Tuesday, November 25, 2014

The no-indictment-of-Wilson post

You know the result.  Perhaps also about Missouri State Senator Maria Chappelle-Nadali's rant on MSNBC about "St. Louis's race war" and "systemic racism."  About Brown's mother's post-announcement rant about how "you motherf-----s think this is a joke!"  About the miles-long traffic back-up on Interstate 44 due to its being blocked by "protestors."  About the 25 structural fires in Ferguson.

What reaction does this invoke in you?  The main component of my attitude is embarrassment.

I'm so damn tired of preoccupation with race.  I was tired of it before Eric Holder called us a "nation of cowards."  Before Soledad O'Brien's multi-installment series on race for CNN.  Hell, I was tired of it back in 1987, when Al Sharpton hustled his way to fame in the Tawana Brawley fraud.

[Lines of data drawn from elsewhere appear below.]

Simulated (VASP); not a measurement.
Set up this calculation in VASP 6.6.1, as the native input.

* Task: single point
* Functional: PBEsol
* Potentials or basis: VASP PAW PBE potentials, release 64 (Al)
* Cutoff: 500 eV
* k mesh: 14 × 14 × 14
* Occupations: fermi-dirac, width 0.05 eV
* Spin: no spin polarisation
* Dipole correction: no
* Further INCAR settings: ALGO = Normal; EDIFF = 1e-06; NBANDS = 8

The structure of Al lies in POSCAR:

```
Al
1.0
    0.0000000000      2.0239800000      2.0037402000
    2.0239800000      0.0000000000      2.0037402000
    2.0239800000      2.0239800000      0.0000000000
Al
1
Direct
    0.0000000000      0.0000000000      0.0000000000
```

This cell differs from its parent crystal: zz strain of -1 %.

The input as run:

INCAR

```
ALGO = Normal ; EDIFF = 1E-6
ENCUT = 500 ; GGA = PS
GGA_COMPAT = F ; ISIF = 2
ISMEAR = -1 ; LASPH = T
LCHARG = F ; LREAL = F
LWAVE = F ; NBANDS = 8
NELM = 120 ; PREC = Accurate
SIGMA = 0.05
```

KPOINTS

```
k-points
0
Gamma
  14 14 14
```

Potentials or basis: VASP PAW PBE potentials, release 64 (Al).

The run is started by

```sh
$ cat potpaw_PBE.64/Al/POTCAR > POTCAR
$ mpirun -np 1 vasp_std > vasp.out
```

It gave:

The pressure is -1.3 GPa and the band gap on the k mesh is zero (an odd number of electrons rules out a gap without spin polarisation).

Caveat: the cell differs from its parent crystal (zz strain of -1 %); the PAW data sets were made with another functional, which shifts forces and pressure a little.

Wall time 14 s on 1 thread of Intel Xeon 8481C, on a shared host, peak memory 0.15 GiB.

There was a time when a distinctly black take on American life was a rich contribution to American culture.  That's what the great musical comedies of Will Marion Cook and Bob Cole and J. Rosemond Johnson and Eubie Blake and Noble Sissle were all about.  That's what the Harlem Renaissance  - Langston Hughes, Zora Neale Hurston, Duke Ellington et al - was all about.  The great musical forms - jazz, jump blues, doo-wop, classic soul both southern and northern - without which twentieth-century America would have had an entirely different feel.  The distinct take on cuisine.

When did all that begin to deteriorate?  About the same time as American culture overall began to deteriorate.  In the case of Americans who happened to be black (the "black community," as it's generally called), Daniel Patrick Moynihan sounded the alarm - and caught no small amount of flack for it - in 1965, with his report on the perilous state of the black family.

And that has continued apace. We all know the statistics about out-of-wedlock births, unemployment, incarceration rates.

Along with drugs and welfare, a major culprit is the race-hustler industry, led by the aforementioned Sharpton. It has its barricade-manners, as well as its intellectuals (Cornell West, Stanley Crouch).  There's quite a pantheon of very rich music moguls who have provided the soundtrack for it.

This cabal of poison-dispensers has tried to perpetuate a notion of a "black community" way out of proportion to the realities of twenty-first-century American society.  While countless Americans who happen to be black are living proof that anybody of any color can become successful, prosperous contributors to this world, there is an increasingly desperate attempt on the part of the hustlers to keep pigmentation front and center.  I discussed this in a recent post on race, citing the new ABC-TV sitcom about an advertising executive, husband and father who is worried that his kids aren't growing up "black enough," along with some other examples.

The raw truth is that an undeniable, distinguished, distinctly black strain of the overall American heritage has been blown way out of proportion so that a few loudmouths can make lots of money and wield lots of influence.  And so a lot of barely civilized people can do dope and screw on the government dime.

The only answer is to just plain not play in that.  Whatever your color.  Build a life of achievement, family and real personal growth, whoever you are.  If you're black, that will come through.  After all, you cook dinner in the evening, and you have a music library. If your background is Irish, that will come through.  Ditto Italian.  Ditto Mexican.

But knock it off with this crud about how your demographic identity makes it impossible to just get up in the morning and live an American life, like most of your fellow citizens are doing.

It's a crock, and, hopefully, it's ringing increasingly hollow.

1 comment:

  1. A fine Kerouakian roll of spontaneous con prosidy here. Go and Howl!